The ongoing pressure on engineering companies to reduce costs, increase efficiency and yield a higher return on investment (ROI) is pushing many business leaders to consider alternatives to direct-drive motor systems in the form of various mechanical transmission solutions. Although gearing systems can offer simplicity, cost effectiveness and flexibility, it's not always clear which type of setup is best to use. Here, Graham Mackrell, managing director of Harmonic Drive UK, explores and critiques the four main gear types.
There is no doubt that gears play a critical role in the world we live in. From large scale deep-sea oil and gas drilling and industrial manufacturing the world over, to small scale applications such as the conveyor belt at the till in your local supermarket and even the tiny gearbox in your car's windscreen wipers, gears are invaluable.
It's no surprise then, that putting aside a short-lived decline during the 2009 financial crisis, the global market for gearboxes and geared motors has seen year-on-year growth over the last decade. Recent research by Frost & Sullivan has shown that the market earned revenues of $12.8 billion in 2013 and, due in part to continued innovation in wind power, is estimated to reach $15.67 billion by 2017.

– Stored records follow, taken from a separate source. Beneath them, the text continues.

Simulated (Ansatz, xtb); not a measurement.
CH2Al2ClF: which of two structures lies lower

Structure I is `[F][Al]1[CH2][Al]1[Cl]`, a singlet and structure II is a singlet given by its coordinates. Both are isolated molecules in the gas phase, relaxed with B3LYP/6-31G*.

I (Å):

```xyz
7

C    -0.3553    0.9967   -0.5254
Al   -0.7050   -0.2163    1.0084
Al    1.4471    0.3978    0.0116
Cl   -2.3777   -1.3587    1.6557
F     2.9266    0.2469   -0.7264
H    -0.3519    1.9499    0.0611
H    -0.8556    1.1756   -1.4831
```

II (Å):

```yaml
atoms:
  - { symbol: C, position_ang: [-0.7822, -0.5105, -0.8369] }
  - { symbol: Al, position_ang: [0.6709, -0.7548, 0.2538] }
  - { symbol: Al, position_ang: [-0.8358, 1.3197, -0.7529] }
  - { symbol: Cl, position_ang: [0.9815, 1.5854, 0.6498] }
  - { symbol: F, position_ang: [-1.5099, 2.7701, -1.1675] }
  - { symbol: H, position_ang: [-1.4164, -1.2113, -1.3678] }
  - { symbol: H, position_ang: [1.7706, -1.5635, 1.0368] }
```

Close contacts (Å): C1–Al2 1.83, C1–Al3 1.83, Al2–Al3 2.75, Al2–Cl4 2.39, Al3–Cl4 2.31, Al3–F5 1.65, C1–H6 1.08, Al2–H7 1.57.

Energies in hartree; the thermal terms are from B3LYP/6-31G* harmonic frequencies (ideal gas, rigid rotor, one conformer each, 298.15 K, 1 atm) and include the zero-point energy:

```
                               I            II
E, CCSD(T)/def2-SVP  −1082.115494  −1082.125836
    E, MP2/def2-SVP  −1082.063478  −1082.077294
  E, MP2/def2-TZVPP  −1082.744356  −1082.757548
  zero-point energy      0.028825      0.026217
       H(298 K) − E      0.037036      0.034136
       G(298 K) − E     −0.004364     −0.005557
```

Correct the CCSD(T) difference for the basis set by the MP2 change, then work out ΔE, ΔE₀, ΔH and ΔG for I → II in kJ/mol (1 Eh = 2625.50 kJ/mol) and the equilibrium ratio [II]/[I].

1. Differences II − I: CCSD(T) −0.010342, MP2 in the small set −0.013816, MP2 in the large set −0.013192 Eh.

Currently, the market is weighted geographically towards the Asia-Pacific region. However the slowdown of the Chinese economy due to overproduction in recent years, in addition to an increasing demand for high-precision gearing systems for broadcast and aerospace, is set to provide growth in the North American and European regions.
Gear system technology
Although there are now a variety of electrical configurations to choose from, this hasn't always been the case. Before widespread electrical innovation in induction motor technology and the advent of variable speed drives (VSDs), controlling the output speed of a system was achieved through the use of gears.
This means that the final output speed of a typical squirrel-cage motor running at 1440rpm can be reduced as required by varying the gear reduction ratio. This increases flexibility by allowing the same motor to be used for different speed applications without a VSD.
It is now of course possible to control the speed of a motor using VSDs however the drive cannot replace the gear's other key benefits, torque multiplication and inertia matching, allowing a relatively small, low power, motor to move and accurately control a large load, hence reducing running costs and general machine weight and size.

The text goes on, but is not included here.